Let $f(x,y)=(x^2-y^2,2xy)$
Prove it is not restricted the domain of $f$ then $f$ don't have inverse.
I proved this: "Prove for all point $(x_0,y_0)\not =(0,0)$ the restriction of $f$ to neighborhood $(x_0,y_0)$ have inverse."

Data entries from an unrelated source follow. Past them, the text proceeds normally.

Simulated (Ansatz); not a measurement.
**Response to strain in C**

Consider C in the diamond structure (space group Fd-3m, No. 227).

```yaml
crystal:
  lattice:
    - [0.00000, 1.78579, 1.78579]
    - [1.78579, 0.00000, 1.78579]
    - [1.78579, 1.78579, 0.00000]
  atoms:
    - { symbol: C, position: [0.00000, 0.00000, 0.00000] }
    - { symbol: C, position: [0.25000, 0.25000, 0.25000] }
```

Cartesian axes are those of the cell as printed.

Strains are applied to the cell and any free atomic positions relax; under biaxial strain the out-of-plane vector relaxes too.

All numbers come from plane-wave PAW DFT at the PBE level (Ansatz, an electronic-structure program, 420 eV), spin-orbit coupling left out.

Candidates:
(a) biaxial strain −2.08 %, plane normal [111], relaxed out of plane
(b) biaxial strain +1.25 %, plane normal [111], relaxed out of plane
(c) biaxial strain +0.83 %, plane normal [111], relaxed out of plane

I don't sure of how attack this exercise. But i think this:
Suppose $(x_0,y_0)=(0,0)$, then
$$f'(x_0,y_0)=\begin{pmatrix} \nabla f_1(x_0,y_o) \\ \nabla f_2(x_0,y_0) \end{pmatrix}=\begin{pmatrix} 2x_0 &-2y_0\\ 2y_0 & 2x_0 \end{pmatrix}\implies \det(f'(x_0,y_0))=4x_0^2+4y_0^2=0$$
Then $f'(x_0,y_0)$ is not invertible.
Here i'm stuck. can someone help me?
If the domain is the whole ${\bf{R}}^{2}$, then $f$ has no inverse because it is not one-to-one: For any pair $(x,y)\ne(0,0)$, then $(-x,-y)\ne(x,y)$ but $f(-x,-y)=f(x,y)$.